Friday, July 30, 2010

Social Work

A social worker I know once described a major frustration of working in a state system. Sometimes a child is clearly being abused but not badly enough to justify removing the child from the unhealthy environment. At that point, the depressing hope for the future may be that the child be abused just badly enough to provide enough evidence to get him or her out of the awful situation.

I was reminded of this sad description by a New York Times article on the long history of pollution in the Gulf of Mexico. Terrible as the oil spill may be, one positive aspect is that serious attention and money are finally being given to the region.

Thursday, July 29, 2010

Asbestos in serpentinite

California is debating whether or not to drop their official state rock. The mineralogy community is now going batsh*t.

Personally, I’ve never had any particular use for state rocks or state birds or state whatevers. They were always just items on the list of stuff to memorize. Except for the Catahoula Leopard Dog and Petosky Stone, of course. They’re alright. However, the appeal of these items for educating people continues to elude me, particularly with all the dramatic geologic events (volcanoes, earthquakes, extinctions, climate change…) that we can discuss instead.

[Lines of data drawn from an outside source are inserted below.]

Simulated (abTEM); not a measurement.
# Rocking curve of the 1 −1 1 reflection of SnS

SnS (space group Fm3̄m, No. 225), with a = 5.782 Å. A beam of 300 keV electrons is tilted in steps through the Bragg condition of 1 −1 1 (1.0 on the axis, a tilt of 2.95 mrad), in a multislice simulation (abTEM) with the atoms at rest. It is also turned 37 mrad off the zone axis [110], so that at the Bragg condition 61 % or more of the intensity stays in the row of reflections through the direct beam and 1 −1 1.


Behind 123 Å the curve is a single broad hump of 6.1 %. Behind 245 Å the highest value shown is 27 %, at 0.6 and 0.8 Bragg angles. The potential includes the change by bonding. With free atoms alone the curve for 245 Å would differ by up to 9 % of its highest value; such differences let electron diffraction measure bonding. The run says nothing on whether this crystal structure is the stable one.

Still, if you decide to designate a state rock, I agree that it’s a little silly to then go through all the trouble and expense of dropping it. My understanding of the argument for de-rocking CA is that celebrating a rock that contains any amount of any form of asbestos constitutes support of the use of very hazardous materials in buildings. This argument has gotten mineralogists in a funk. Their (ok, our) main issue is this:

Some types of asbestos have been shown to be significantly less harmful than others.

The term asbestiform refers to a shape, not a particular mineral. Several minerals can take this shape (I believe there are 6 officially regulated types), and little evidence exists to suggest that the particular type of asbestos found in the CA state rock is especially harmful in most situations. The cute analogy suggested by Mary Johnson is asbestos: amphibole asbestos (the really bad stuff) as ivy: poison ivy.

Wednesday, July 28, 2010

Hello World

This blog is about science and my experiences with it. As a woman struggling to make good use of a PhD in science, I often run across the “leaky pipeline” metaphor to describe the absence of women at high levels of science (i.e., tenured at major research universities). I’m not thrilled with this metaphor. Why would anyone want to be stuck in some dark, clammy pipe? Science should be about exploring the world, not feeling confined to The One True Path of pursuing tenure. Not that I’m against having a tenure-track gig, mind you. I just want other options, and I believe that many if not most other scientists do to.

My primary fields of interest are mineralogy and materials science applied to environmental and energy issues. My expertise is on nuclear waste, but I’m interested in any and all nasties – arsenic, organics, whatever. The big issue of the day is the BP oil spill off the coast of Louisiana, which happens to be where I grew up and went to college, so I imagine that will come up.